They run a version of Meridian 59 and Underlight (both these games also run independently) as well as some other online rpgs (text based) and stragegy games.

Neocron, which has a small yet loyal fanbase is still running (the cyber punk FPS style MMORPG), which I still re-up (just love the atmosphere). Not sure about the last subscriber numbers, but I am pretty sure that they are less than EVE has.

The Near Death Studios version of Meridian 59probably has well under 1000 subscribers, and seems to sustain itself. Psychochild, one of the original devs of the 3DO version (who bought it from 3DO) has said that they will have it up as long as people want to play it.

HRose
09-03-2005, 05:58 PM
They have one server, and what, 20k subscribers?
64k and growing. Aiming to 75k by the end of the year.

Marcus
09-03-2005, 06:07 PM
Its that many? The most I have ever seen online is like 12k ish.

Pod
09-03-2005, 06:10 PM
Online and Subscribers are two different things ;)

First off all - there's people on the other side of the world, so probably double your immediate figure. Then there's accounts that people have abandoned..

Marcus
09-03-2005, 06:11 PM
Well yeah I know that but still with 65k + you would think that at anytime there would be 15k+ online I dunno I thought 20k was more likely.

Like right now there are only 8700 online.

Backov
09-03-2005, 06:12 PM
Ya that number surprises me too. That means they're well out of the sustainability range and into the "damn good profit" range. Good for them, it's a good game.

Skotos seems quite cool as well, that's almost precisely what I was thinking of. I wonder how they work it with their partners as far as money goes.

Pod
09-03-2005, 06:12 PM
Maybe they're all Europeans? :)

I dunno. Still, what's a "boutique MMO" :O I can't figure it out....

Backov
09-03-2005, 06:14 PM
Maybe they're all Europeans? :)

I dunno. Still, what's a "boutique MMO" :O I can't figure it out....

Simply a small, specialty MMO with a very small clientele. I'm not sure where I saw the term coined but it fits. A boutique MMO, like a boutique, doesn't need a large Walmart-sized clientele, it just needs a small group of loyal shoppers.

Calistas
09-03-2005, 11:28 PM
www.urbandead.com - Come up with a good idea and people will come :)

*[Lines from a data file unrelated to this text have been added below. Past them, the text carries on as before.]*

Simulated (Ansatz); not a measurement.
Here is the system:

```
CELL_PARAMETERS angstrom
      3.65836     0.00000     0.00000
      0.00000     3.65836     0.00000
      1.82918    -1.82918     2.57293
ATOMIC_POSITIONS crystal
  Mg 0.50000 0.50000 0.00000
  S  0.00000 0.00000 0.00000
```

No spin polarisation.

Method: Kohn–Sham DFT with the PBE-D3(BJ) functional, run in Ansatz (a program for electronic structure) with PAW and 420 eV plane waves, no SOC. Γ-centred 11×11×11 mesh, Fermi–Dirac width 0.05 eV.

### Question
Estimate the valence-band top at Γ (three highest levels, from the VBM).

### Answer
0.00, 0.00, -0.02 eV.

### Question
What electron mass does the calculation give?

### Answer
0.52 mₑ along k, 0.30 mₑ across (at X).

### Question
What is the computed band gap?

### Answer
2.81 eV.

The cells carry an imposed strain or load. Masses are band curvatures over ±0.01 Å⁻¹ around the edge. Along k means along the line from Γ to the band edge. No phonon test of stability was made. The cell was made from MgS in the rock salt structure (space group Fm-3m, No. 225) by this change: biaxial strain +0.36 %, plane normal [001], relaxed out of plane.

I think for a niche mmorpg you need
- a strong meta-game (ie, there's stuff to think about and organise outside the game). This keeps people's minds off the crumy graphics
- players can look after themselves and don't need too much GM help (keep costs down).
- focused gameplay that doesn't have a million interacting systems to program.

...and so on :)

Peter

HRose
09-03-2005, 11:39 PM
In general you take the peak of contemporary users and multiply them x 4.

14.000 x 4 = 56.000

Which is not so off.

Xemu
09-04-2005, 12:09 AM
Man, if someone took a game concept like Urban Dead and did a "real" implementation of it (ie, not "get actions slowly over time" and most importantly not using a horrible web interface) I would be so addicted...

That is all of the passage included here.